I love television...a lot! I grew up with an appreciation for content creation [Ed’s note: He means TV and movies] and watched TV and film [Ed’s note: told you] through a lens most people don’t from a very young age. I admit its strange for a child to watch Darkwing Duck and ask what are the motivations of a given character, but I am who I am. Watching TV as much as I do and how I do doesn’t make me better than any other TV viewer, but I have found it invites healthy debate from friends and family as to what I think of a given show. TV and film are art created for the sole purpose of being judged. I get my judgment. You get yours. And then we get to fight it out.

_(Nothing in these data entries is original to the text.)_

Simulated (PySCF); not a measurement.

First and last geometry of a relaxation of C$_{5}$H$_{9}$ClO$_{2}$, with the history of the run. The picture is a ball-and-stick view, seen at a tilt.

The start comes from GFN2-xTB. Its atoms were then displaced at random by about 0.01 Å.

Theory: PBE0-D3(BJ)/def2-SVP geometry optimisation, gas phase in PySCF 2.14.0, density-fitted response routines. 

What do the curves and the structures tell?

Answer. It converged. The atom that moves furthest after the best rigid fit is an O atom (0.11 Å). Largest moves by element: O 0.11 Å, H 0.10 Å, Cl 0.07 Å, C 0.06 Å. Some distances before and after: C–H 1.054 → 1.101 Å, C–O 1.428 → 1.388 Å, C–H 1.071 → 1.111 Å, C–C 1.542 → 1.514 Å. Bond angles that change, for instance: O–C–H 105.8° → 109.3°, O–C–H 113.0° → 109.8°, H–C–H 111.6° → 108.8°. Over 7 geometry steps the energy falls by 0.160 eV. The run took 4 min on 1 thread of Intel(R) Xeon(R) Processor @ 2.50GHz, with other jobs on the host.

A long time ago I was asked my opinion by a close friend on Game of Thrones (GoT) in a dinner party setting. I said, “I didn’t really like it.” I wasn’t ready for the sheer disgust that my friends would show as a result of my not liking their favorite show, especially since I had been asked for my opinion. I would have been better off salting their food and laughing about it. Every time I see them they remind me that I don’t like it. They sometimes introduce me as the guy who doesn’t like GoT to their friends and co-workers. Every time this happens the shock from the new person who finds this out is the same. “Really? How? Why?” My friends and their friends struggle with this has gone on for years. Seriously, it’s the biggest argument I have had with friends since Biggie and Tupac. For those of you too young to understand this reference Biggie and Tupac were rappers who died to gun violence back when that was a thing [Ed’s note: He’s being sarcastic here. RIP Nipsey Hussle]. Now rappers just make a ton of money through SoundCloud. In the 90s and 00s. Rappers literally died for their art (luckily, America has solved its gun violence problem since then). It’s important to juxtapose actual gun violence against what I am going to say because Game of Thrones and all arguments about it are make-believe. There’s no need for vitriol or anger, it’s an opinion of one fan of the golden age of television has. Win, lose or draw, we can all bring a healthy debate.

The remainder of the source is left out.